It wouldn't be retarded if it wasn't expending a lot of effort (and confusing the hell out of users) to get to that bad destination. But that's what it does.
When you consider "solutions" to this "problem", model it against an adversary with a camera.
The author of this post means well, but just masking the password characters, like every secure system has done for the past couple decades, remains the right answer.
A: It only uses the first 20 bytes of the hash. You could narrow it down from this if you were really determined, but you'd not be able to reverse it.
B: The visualization of the sparkline doesn't have the fidelity to determine between characters 6 and 7. So you'd have a range of possible characters.
C: The alternative being suggested by Jakob Nielsen is no masking at all ( http://www.useit.com/alertbox/passwords.html ) - which is less secure? I know this isn't the best argument, but it still is -an- argument.
With that out of the way, my paranoid mind agrees with you in this context: just masking the passwords is the more secure solution. But that doesn't mean that experiments to provide a more usable approach with (arguably) equal security should be avoided.
(b) The goal of the attack isn't to magically conjure the password; it's to magically conjure a searchlist of several tens of passwords, which is a game-changing improvement over a searchlist of, say, 72^8 passwords, or even tens of thousands of dictionary words.
(c) The alternative suggested by Jakob Nielson is manifestly and categorically asinine.
Good on you for a finding an application for visualizing a SHA1 hash. You score maximum points for cleverness. But now you should retire this idea.
Fidelity of the graphs wouldn't matter at this point, you would just take the closest match and backtrack if necessary.
Which can record your hands? :)
I figure that the offline dictionary attack could be foiled if this was a Firefox extension that generated a random salt on installation. (of course, this doesn't work if you want to play WOW on an Internet Cafe)

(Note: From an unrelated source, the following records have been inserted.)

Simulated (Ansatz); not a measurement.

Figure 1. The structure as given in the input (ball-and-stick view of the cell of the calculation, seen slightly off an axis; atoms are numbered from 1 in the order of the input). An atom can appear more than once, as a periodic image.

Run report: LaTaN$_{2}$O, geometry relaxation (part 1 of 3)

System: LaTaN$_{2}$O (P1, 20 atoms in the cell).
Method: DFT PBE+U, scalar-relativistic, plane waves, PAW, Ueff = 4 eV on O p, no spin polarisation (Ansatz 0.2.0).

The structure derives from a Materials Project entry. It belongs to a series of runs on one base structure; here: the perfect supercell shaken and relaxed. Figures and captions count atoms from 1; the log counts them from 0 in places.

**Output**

My main reaction to the experiment is that I don't know many people who touch type (at least when it comes to their password): I've had people accidentally type their password on the username field in front of me countless times because they weren't even looking at the screen.
I don't see why I should worry about big brother FUD when I could embarrass myself any time by accidentally pressing caps lock instead of tab.
People just like memes. They're fun to talk about. I promise you there are 1,000 better problems for you to tackle in your app than the suboptimality of password masking. This guy managed not only to waste time, but also to promote an actively evil security extension.
I actually don't think the idea of this is all that terrible, just that the implementation isn't right. For example, I can't think of a reason why the representation needs to be unique -- the user would only need a clue if their password is the wrong length or if they likely have a typo. Also, the specific representation used is too resource-intensive; three colored boxes would work just as well.
Still, even if the system returned hundreds of possible passwords for a given hash, and even if it wasn't resource-intensive, it's still providing clues to a third party, which you don't generally want to do. You're still dramatically decreasing their search space.
EDIT: On second thought, there might be a way to make this a little less horrible. If you assume that the user will generally be very close to correct in typing their password, then you could tune a function that would produce dramatically different results for similar passwords, and similar results for dramatically different passwords -- a kind of inverted hash function. Such a function probably already exists, I'm just not familiar with it. If you did that, and completely obscured what the user was typing, so that an eavesdropper couldn't tell the length of the password, then you might be increasing the search space compared to simply displaying asterisks.
Kudos for imagination.
Back to the initial problem, after successive attempts you may remember the shape and colors, problem is, most business complain new users can't remember their passwords after registering, so there won't be a second time.
The only way of better remembering something is by viewing it.